The pope;no news…

It might have been a folk tale but when I resided in that great city of Manchester, it was said that on a slow news day, the newspaper sellers would put the headline ” The Pope;no news!” headline on their little boxes from where they dispensed their wares. This was in fact true, within the pages of their papers there was no news of the Pope. So it was all factually true a it shifted quite a few of the papers as there are many Roman Catholics in the City ( generally the Manchester United supporters ) and quite a few protestants ( Manchester City supporters ) who might look just to see if they had grounds to upset the United supporters.

The sellers themselves would wear a non-commital scarf and the “endless” gloves were an essential fashion accessory, especially in the cold weather.

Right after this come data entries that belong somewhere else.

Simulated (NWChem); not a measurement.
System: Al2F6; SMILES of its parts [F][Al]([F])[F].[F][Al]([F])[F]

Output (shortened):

This is another drawing from the Missing Persons book and what follows are Gordon’s words from the book and give a flavour of the type.
Wordman


 

Newspaper Seller

Any sightings should be reported to the Natural History Museum.

There are plenty of people who stand about selling papers but specimens of Newspaper Seller must, by definition, be recognisable in the dusk and rain by their cries alone. Saying ‘Big Issue? Have a nice day’ in a polite, self-effacing tone does not make one a Newspaper Seller, quite honestly.

The real thing was ever unmistakable. Anyone from north east Yorkshire would be able to infer from the distant cry of ‘Baybay! Scabbay! Baybay!’ that they were on the other side of the clearing from a man offering the paper, the Scarborough paper. That it was called the Evening News was a matter widely understood and so unnecessary to mention.

Strangers to the famous port 40 miles south would instantly realise that the man selling the late editions of the Hull Daily Mail was the one crying ‘Hawdiwinnahs! Skinnywinnahs!’ Like everybody else in Hull, with the possible exception of the specimen himself, they would never know the wherefore but would buy the paper anyway and without asking about the undernourishment of victorious horses.

In the Great Wen all those thousands of office mice, hurrying down their holes at the end of the day, used to lift their heads briefly at the familiar call of ‘Tennerh! Ee-inn! Tennerh!’ and, without looking at Newspaper Seller, drop a few coins into an outstretched hand in exchange for a copy of the Standard, the Evening Standard.On Sundays, no members of the type were ever seen. Nobody knew where they went. Possibly they hibernated for the day, venturing forth only to the corner shop to purchase a copy of the Tie, Sunnay Tie, or possibly the Zerv Erah, or maybe the Noodawer-eh.Scientists are still trying to prove that Working Men’s Club and Institute Singing Man has evolved from Newspaper Seller, for some reason.

newspaper

Ye Olde Sunnye Dryed Tomato


Another from the book: Some Missing Persons . Again the golden words are crafted by my chum wordsmith Gordon Thorburn: Wordweaver

I hope you’ve enjpoyed them as much as I enjoyed drawing for them.


sunnydryedtomVisitors to this remote and historic ex-hostelry, far up in the hills where rivers rise, always used to enjoy looking at the old photographs on the wall. These reflected a bygone age when the local produce show was held here, customers formed football and darts teams and turned up in Toyota pick-ups.

Those were the days, my friends, when the pub was the social sine qua non of a scattered rural community. The community is still scattered but if anybody wants a pint now it has to be a widget tin from the supermarket down the valley; no pints have been sold at Ye Tomatoe for a twelvemonth.

Yes, in that short time Signor Pomodoro Lambretta, front of house, and Darren ‘Sharon’ Maclaren, chef, transformed the place. Before, you could only get bitter, lager, Guinness and two sorts of sandwich: cheese and pickle, or cheese. Under Pommy and Sharon, you could have Saltimbocca Siciliano, Fegato alla Milanese, Pavarotti alla Mariolanza and various fusion dishes, including Szechuan Ostrich Stroganoff and Thai Broken Harbour Soup with Wild Orkney Octopus. You washed these down with 35 different sorts of Bardolino and 27 of Frascati. If you got too merry you could have bed and full Italian breakfast for the price of a farm labourer’s week’s wages.

It was not long before the two proprietors discovered that Upper Weirdale was no place for a gastropub. Their loan was called in and they had to sell the place as a private house, so that was that.